How to Shoot Your First Scene Without Losing Your Mind

When facing a script, and trying to envision how to bring it to life, it’s easy to get overwhelmed. The solution to this is to make the problem smaller. Rather than trying to figure out the whole story, work with a small chunk of the script, say a few lines exchanged between two characters. Then, start asking yourself the question, what does each character want? As soon as you know the answer, then you can start thinking about some of the visual elements that will go into the scene. For example, if a character has something to hide, they might not look someone in the eye, or they might stay closer to the door. If a character wants to get closer to someone else, they might lean in. In this way, directing is not about “style” but about action.

A common mistake made by novice directors is to think about the camera before movement and emotion. No amount of lovely composition can save a scene in which actors don’t have clear physical intentions. Take a crack at the scene without a camera. Simply watch the way the scene plays when one man is trying to convince the other man of something, and that man is not buying it. After a few times, you will start to see moments where they hesitate, where they talk over each other, where they stand up. It is only then that you should think about where you might want to place the camera. Not where you would like it to look good, but where you might place it to actually capture the shifts in behavior.

Take 15 minutes. Find a two person scene that is three pages long or less. Read it twice. Once sitting, read it out loud. Then standing up, read it again and try to move across the space as each character, shifting positions for every line. Where do you feel awkward? Where is it easier to get around? Use the rest of your 15 minutes to draw a simple plan and diagram the movement with arrows. This exercise helps you see scenes as movement in 3-D space instead of flat text on a page. If you do this exercise with a different scene every day, you will be able to develop your instincts much quicker than trying to lay out an entire production at once.

If you find yourself stuck, it may be because the objective of the scene is too nebulous. If you’re feeling bored, try pushing the scene to an absurd extreme. Tell one character that they desperately want something from the other — approval, a piece of information, a way out of a room — and then make it impossible for the other character to give it to them. The scene will probably feel awkward or melodramatic, but you will at least discover some options. Then you can reel it back in until it feels real. By doing this, you turn being stuck into a series of revisions rather than a road to nowhere.

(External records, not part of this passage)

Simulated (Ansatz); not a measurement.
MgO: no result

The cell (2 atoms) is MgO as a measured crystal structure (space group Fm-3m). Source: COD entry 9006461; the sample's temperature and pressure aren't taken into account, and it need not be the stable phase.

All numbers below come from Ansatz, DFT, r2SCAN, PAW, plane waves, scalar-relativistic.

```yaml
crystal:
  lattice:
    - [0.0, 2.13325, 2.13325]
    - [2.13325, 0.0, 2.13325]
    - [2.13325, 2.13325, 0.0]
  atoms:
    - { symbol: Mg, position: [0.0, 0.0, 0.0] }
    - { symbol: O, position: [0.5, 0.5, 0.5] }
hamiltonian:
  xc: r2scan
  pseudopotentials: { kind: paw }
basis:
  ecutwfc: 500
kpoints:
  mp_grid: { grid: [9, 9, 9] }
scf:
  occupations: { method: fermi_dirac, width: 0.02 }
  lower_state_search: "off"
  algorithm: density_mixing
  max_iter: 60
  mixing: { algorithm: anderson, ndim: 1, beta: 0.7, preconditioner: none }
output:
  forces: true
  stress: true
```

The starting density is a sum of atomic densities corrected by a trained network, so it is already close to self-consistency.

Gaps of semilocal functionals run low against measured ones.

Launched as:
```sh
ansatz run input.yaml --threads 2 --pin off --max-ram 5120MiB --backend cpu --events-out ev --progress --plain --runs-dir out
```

As these smaller moments become manageable, confidence will start to build. So instead of going for inventiveness, go for clarity. Who walks, who stands still? Who owns the scene, who recedes from it? Use your smartphone to record a rehearsal and play it back without the audio to see if the dramatic arc registers on a physical level. If it reads without audio, you have something. Once that’s in place, it’s easier to refine the scene by deciding how to place the camera, how to move the camera, and how to use editing to make that scene sing.